Penetration Testing mailing list archives

Re: Layer 2 arp snooping without Layer 3?


From: Nikolaj <lorddoskias () gmail com>
Date: Thu, 25 Oct 2007 10:44:52 +0300

offset wrote:
I've been playing with arp poisoning lately and had some questions about arp poisoning without layer 3.

Is it possible to configure a linux system with one NIC to act as a layer 2 bridge instead of using IP forwarding 
(layer 3)?

I can poison another systems arp cache to come to my MAC address for its default gateway, but I'd like to do mitm 
snooping without my NIC having an IP address signed.
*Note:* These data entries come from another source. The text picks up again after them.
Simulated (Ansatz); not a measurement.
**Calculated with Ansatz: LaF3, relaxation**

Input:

Just asking if this is a possibility to configure linux bridging to route traffic destined for my MAC to be routed back 
out at layer 2 to the real default gateway MAC.

I've been playing around with setting up a layer 2 bridge (bridge-utils) on linux, but not sure if I can say, all 
packets that arrive to my bridge via arp poisoning will be re-routed out to the default gateway MAC to keep the victims 
network from halting due to lack of layer 3 (no ip address to forward through).

Regards,

Well you could poison one's cache but without you having an ip address it will be pointless. Arp is used to map l2 to l3. So if you send rogue packets saying that mac 11:22:33:44:55:66 is on your ip address without you having one the hosts will start sending packets to the rogue ip address ( that should be yours) and because you don't have it setup the traffic will go to /dev/null ( the switches will forward it to you nic but you won't have an ip address and the kernel will most likely discard it). I think this is what will happen. And ARP is designed to find an address based on another one.